Injury interruptions and ill-timed defeats have kept Josh Emmett away from title contention in the Ultimate Fighting Championship featherweight division. Even so, the 37-year-old appears to have at least one more surge left in him.


Emmett will attempt to buoy his stock at 145 pounds when he toes the line against Calvin Kattar in the UFC on ESPN 37 headliner this Saturday at the Moody Center in Austin, Texas. The Team Alpha Male rep enters the Octagon on the strength of a four-fight winning streak. He last appeared at UFC 269, where he was awarded a unanimous decision over Dana White’s Contender Series graduate Dan Ige in their three-round pairing on Dec. 11.

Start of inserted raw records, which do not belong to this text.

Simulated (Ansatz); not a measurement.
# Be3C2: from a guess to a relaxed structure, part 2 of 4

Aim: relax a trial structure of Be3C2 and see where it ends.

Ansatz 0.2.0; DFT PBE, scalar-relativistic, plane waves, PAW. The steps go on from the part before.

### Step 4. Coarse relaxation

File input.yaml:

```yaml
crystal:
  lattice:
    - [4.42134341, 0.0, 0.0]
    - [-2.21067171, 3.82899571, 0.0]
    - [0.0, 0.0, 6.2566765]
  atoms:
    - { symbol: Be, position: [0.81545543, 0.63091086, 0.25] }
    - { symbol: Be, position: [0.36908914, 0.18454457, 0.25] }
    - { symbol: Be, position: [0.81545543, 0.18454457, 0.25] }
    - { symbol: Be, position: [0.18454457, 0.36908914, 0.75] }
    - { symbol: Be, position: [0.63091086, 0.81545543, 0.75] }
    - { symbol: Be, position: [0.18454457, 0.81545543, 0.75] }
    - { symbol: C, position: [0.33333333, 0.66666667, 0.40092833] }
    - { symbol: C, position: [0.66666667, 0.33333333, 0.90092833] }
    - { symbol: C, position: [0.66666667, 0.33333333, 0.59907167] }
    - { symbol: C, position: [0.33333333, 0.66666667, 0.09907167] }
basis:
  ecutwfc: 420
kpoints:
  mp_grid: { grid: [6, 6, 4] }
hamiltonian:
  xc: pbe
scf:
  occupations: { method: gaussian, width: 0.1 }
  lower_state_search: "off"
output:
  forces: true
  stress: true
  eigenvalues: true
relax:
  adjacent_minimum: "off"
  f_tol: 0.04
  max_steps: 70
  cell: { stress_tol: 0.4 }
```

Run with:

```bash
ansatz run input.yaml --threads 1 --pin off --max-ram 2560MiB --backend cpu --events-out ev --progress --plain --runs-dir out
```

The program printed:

As Emmett makes final preparations for his high-stakes showdown with Kattar, a look at some of the rivalries that have helped shape his career to this point:



Emmett kept his perfect professional record intact and made a successful promotional debut when he escaped with a split decision over the Guamanian grappler in their UFC Fight Night 87 lightweight prelim on May 8, 2016 at the Ahoy Rotterdam in Rotterdam, Netherlands. All three judges struck 29-28 scorecards: Ben Cartlidge and Maciej Motylewski for Emmett, Andreas Gruner for Tuck. A short-notice replacement for the injured Nick Hein, Emmett perplexed his counterpart with his aggression and movement for the better part of two rounds. The overhand right was his weapon of choice, as he paired it with the occasional leg kick. In the third round, Tuck uncorked a wheel kick that caught the former West Coast Fighting Championship titleholder on his left hand. The impact resulted in a compound fracture to Emmett’s ring finger and forced him to retreat until the final bell. Tuck pursued him with head kicks and knees but could not author the finish he needed.



The former Titan Fighting Championship titleholder touched down in the Ultimate Fighting Championship when he eked out a split decision over Emmett as part of the UFC 210 undercard on April 8, 2017 at the KeyBank Center in Buffalo, New York. Judge Dave Tirelli scored it 29-28 for Emmett, while Douglas Crosby and Sal D’Amato saw it 29-28 and 30-27 for Green. Emmett was effective in spurts, particularly with lunging right hands and leg kicks. Green countered with straight and sharp punching combinations, sprawled out of takedowns and mixed in a clean right jab when the situation called for it. The Henri Hooft protégé did his best work in the second round and then secured a takedown on the overaggressive Emmett in the third, short-circuiting his momentum. It remains one of only two career losses on the Phoenix native’s resume.



Emmett knocked out the perennial Top 10 contender in the first round of their UFC on Fox 26 co-main event on Dec. 16, 2017 at the MTS Centre in Winnipeg, Manitoba. A replacement for the repurposed Jose Aldo, the Team Alpha Male standout brought it to a close 4:33 into Round 1 and announced his arrival as a major player at 145 pounds. Faced with a size and strength disadvantage, Lamas employed low and high kicks with both legs in a bid to keep the powerful Californian at bay. The upset-minded Emmett had other ideas. He countered a leg kick from Lamas with an errant overhand right and then sent a picture-perfect left hook sweeping behind it. The Chicago native was out cold upon impact, his head bouncing violently off the canvas to add insult to injury.



The Alliance MMA export resurfaced in the Ultimate Fighting Championship featherweight division when he knocked out Emmett with punches and elbows in second round of their UFC on Fox 28 headliner on Feb. 24, 2018 at the Amway Center in Orlando, Florida. The end came 95 seconds into Round 2. Stephens, however, was the first man to hit the deck. Emmett countered an ill-advised uppercut from “Lil’ Heathen” with a right hook in the first round. It resulted in a knockdown, but Stephens quickly cleared the cobwebs, escaped to his feet and drew the Team Alpha Male rep deeper into the fight. Early in Round 2, he sat down Emmett with a left hook, followed with a series of elbows and unsheathed a knee strike that appeared to glance off the grounded Californian’s head. Referee Dan Miragliotta did not flag Stephens for the apparent foul, and the barrage continued. Emmett fell to his back, where a crushing elbow turned out the lights and saddled him with the first stoppage loss of his career.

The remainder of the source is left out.